Her recounts bring to my mind my own experiences: the love of school, the fear of failing, and the times I, too, bombed on a speech, a test, or a project. Now that I’m a college professor and used to student panics, I have a great deal of empathy for the college student, especially those who really care about their grades and have a real desire to learn. And the truth is, that is the majority of students; at least in my experience.
Sure, there are those that sign up for a class then never show up. They end up with a fail grade and to their dismay they discover that down the road, when they finally grow up enough to apply themselves that the grade point average suffers forever due to that “F.” I’ve long since given up in trying to convince students to drop the course if they discover they can’t cut it; after two warnings I say no more about it. It’s the students that see college for what it really is – that of a learning experience, that I put my efforts into. Both my daughters fall into that category; when they are in school they love to talk about what they are learning, and the best part of all (aside from my pride in their accomplishments) is that I learn something new from them, too. There’s lots of new stuff for me to learn; after all, it’s been a while since I was in school. Life truly is a life-long learning experience, from real-life experience and from books, not just a stepping stone to a high income paycheck.
I have to say, I just don’t understand anyone who is not a reader. So much knowledge can be gained from the written word and I can’t grasp the notion that reading for pleasure and for learning is avoided by some. But, I realized long ago that what I think is best for me is not necessarily the case for someone else. I recall a woman I worked with during my waitressing days who was single, no children, and hated her job. I pushed and pushed her to either travel or take college classes for a degree and better job opportunities. I envied her the freedom she had to do what she wanted; I was raising my girls, married, and waitressing didn’t bring in much money. One day she shot back at me, “Not everyone wants to do what you want!” or something to that effect. I never forgot how strongly she said those words.

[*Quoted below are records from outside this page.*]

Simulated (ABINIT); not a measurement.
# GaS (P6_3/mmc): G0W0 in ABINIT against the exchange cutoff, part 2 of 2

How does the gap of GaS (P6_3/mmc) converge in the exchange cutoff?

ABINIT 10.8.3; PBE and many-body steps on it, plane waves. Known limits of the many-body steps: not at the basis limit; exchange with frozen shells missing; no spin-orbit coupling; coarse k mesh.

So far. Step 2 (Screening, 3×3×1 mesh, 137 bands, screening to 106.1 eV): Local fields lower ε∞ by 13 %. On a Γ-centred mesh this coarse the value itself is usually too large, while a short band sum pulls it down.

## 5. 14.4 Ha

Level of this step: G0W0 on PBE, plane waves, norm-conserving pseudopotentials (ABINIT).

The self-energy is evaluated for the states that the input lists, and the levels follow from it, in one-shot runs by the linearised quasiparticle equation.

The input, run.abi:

Although it’s hard for me to this day not to try and tell someone how they can have a better life, improve their situation, etc., I know after several incidents such as the one I just described, people do what is best for them, and my idea of what that is may not necessarily work for them. That’s what life experience has taught me.
So, for me, I’ll continue to read and learn for my own benefit, knowing that my kids picked up the same initiative and hopefully, they in turn will pass the love of reading and learning on to their own children.
I can hardly wait for the next dream – probably it will be the one where I have to give a presentation and I’ve forgotten both my notes and my clothes!